How To Turn Fear Of Failure Into Fuel For Fulfillment
I doubt you have many friends who understand what you're trying to do. They pass your business off as a hobby. It's anything but that to you. It's your ticket to freedom. You've tasted what it feels like to not answer to anyone but yourself. It's having the creative freedom to show up as your unapologetic self. There's something you can't explain to people who've never gone all in. Once you've found something you love doing, the money is secondary. It's like a sweet bonus. But the catch twenty-two is the obvious need to make money. How do you find the drive to keep going when you still don't see the light at the end of the tunnel?
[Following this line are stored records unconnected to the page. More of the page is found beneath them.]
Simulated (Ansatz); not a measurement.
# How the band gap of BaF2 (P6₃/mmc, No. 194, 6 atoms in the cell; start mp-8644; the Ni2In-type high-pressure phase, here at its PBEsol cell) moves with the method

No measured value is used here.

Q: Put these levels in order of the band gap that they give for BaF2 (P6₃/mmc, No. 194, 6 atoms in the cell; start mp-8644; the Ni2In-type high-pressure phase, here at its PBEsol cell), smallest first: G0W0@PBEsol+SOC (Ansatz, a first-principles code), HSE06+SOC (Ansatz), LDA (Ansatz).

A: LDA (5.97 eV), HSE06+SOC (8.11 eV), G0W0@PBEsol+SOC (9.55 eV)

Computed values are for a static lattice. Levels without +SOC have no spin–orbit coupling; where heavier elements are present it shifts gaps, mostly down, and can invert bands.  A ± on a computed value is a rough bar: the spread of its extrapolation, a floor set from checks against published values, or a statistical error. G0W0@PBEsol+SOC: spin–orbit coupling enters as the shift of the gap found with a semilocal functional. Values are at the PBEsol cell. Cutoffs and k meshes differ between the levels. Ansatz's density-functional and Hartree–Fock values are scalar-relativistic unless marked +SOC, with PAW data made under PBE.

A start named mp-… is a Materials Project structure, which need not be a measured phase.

Owner of Home By Nine, Tom Harman, had his first panic attack at 28 years old. Let's be clear on one thing. Anxiety is to a panic attack as a Toyota Prius is to a Tesla in a drag race. I liken my first panic attack to walking out the front door, not realizing I'm actually in a plane and I'm Spartan-kicked into a 10,000-foot free fall. Oh, and you forgot to pack a parachute because YOU HAD NO IDEA YOU WERE GOING SKYDIVING TODAY.
It wasn't until Tom's first panic attack that he found out that his father had taken antidepressants for most of his life. Then in August of 2018 Tom's father passed away at the age of 64. Tom saw that a huge part of the struggle in his own ability to get help was, like most men, he was hesitant to see any kind of doctor.
Tom decided to flip the script and start a t-shirt company. It's a company driven by purpose and like most entrepreneurs, fulfilling a desire to help others. He does it by donating a dollar from every shirt to mental health services. His hope is to make mental health something we can talk about without the bullshit stigma.
Passion and profit can sometimes feel like two ends of a magnet.
Tom came to realize while looking at how to grow his business, "There's lots of decent content out there, but so much of it just bombards you with people who are CRUSHING it and trying to sell you these $1,000 courses. It's not always motivating when you think everyone else is just high-fiving and making it RAIN dolla dolla billz 24/7."
Passion runs deep like the blood through your veins. It makes the idea of making a profit damn right terrifying. It feels like it's a part of you. Your whole sense of worth gets tangled in the web. And holy fuck is it ever scary watching a spider creep in as you lay helpless in its grip.
A lot of us expect far too much from our businesses early in the process. It's like being in first-year university and wondering why you don't understand what your older cousin is learning in his master's program.
My niece Mila is 14 months old. She can pull herself up, but her balance is like watching your Uncle Terry's night unfold at an open-bar wedding. It's hard to believe she'll ever walk. My sister could put her through military-esque bootcamp to get her walking, but we'd look at her like a frigging nutjob. And rightfully so.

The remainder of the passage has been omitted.